His solution: "If institutions -- no matter what their size -- have lost market confidence and can't survive on their own, we must be willing to write down their losses, bring in capable management, sell off and reorganize misaligned activities and businesses, and begin the process of restoring them to private ownership."
After the government takes over a bank, restructures it, and replaces the managers, "Shareholders would be forced to bear the full risk of the positions they have taken and suffer the resulting losses."
Take that, Tim Geithner and Citigroup!
The tide is turning against free money for unscrupulous bankers and their investors at the expense of regular folks, at about the same rate the economy is going into the toilet. For emphasis, my friend the economist includes this graph of bear markets, showing the current downturn racing the line representing the 1929 crash to the bottom of the chart.

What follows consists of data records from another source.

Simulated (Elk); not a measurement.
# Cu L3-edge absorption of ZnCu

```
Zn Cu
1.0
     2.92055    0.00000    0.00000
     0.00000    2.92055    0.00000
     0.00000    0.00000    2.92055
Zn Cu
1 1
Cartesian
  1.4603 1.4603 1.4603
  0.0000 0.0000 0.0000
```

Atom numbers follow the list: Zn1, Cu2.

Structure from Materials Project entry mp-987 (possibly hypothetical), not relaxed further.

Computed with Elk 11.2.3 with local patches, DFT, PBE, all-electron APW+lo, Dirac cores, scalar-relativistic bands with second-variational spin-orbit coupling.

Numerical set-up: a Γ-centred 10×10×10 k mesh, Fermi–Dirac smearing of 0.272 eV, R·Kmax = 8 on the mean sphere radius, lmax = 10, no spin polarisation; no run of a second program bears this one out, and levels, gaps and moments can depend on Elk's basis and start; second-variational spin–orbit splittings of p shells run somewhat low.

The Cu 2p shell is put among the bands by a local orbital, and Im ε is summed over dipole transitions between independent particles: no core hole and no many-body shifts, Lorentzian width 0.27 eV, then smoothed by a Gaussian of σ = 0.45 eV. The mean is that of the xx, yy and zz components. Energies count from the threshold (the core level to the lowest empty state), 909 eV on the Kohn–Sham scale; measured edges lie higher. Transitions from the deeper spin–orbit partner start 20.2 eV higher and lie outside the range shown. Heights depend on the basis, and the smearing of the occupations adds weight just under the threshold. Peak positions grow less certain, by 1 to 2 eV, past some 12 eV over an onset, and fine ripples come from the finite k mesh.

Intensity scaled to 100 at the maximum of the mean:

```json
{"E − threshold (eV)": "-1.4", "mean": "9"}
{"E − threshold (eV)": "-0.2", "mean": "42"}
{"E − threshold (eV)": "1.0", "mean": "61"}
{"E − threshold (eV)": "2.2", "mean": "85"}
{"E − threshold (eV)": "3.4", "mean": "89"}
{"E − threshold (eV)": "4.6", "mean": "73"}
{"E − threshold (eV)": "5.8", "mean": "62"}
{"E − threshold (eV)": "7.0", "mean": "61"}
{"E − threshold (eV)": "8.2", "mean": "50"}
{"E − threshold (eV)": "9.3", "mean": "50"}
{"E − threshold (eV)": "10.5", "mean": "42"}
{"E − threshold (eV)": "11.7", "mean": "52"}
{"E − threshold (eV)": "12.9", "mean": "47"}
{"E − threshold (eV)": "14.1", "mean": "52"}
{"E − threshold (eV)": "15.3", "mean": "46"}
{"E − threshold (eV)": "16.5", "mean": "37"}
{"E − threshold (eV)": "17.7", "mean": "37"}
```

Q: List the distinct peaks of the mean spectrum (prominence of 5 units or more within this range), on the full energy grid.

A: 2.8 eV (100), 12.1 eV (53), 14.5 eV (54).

And, finally, Rick Santelli and his colleagues at CNBC get the hilarious knock on the head they deserve from Jon Stewart. In a classic Daily Show Segment, Stewart sends up the absurdity of Wall Street complaints about a tiny portion of bailout money going to homeowners, and then juxtaposes CNBC analysts' predictions with business press clips a few days later: "Bear Stearns is fine" "You can't compare Lehman Brothers to Bear Stearns," "No need to raise capital at Merrill Lynch." These pearls of wisdom all came moments before the banks in question tanked.
Stewart quips: "If I'd only followed CNBC's advice I'd have $1 million, if only I'd started with $100 million."
He concludes with a series of kiss-ass CNBC interviews with CEOs and billionaire operator Sir Allen Stanford, the Texas financier accused of "massive fraud" by the SEC, who recently tried unsuccessfully to flee the United States, and when asked by CNBC's Carl Quintanilla, "Is it fun being a billionaire?" Stanford chuckles, and Quintanella chuckles along with him. "Yes, it is fun being a billionaire," Stanford replies.
"Fuck you," says John Stewart. "You know, between the two of them, I can't decide which one of those guys I'd rather see in jail."
Maybe nationalization is not such an incendiary notion after all.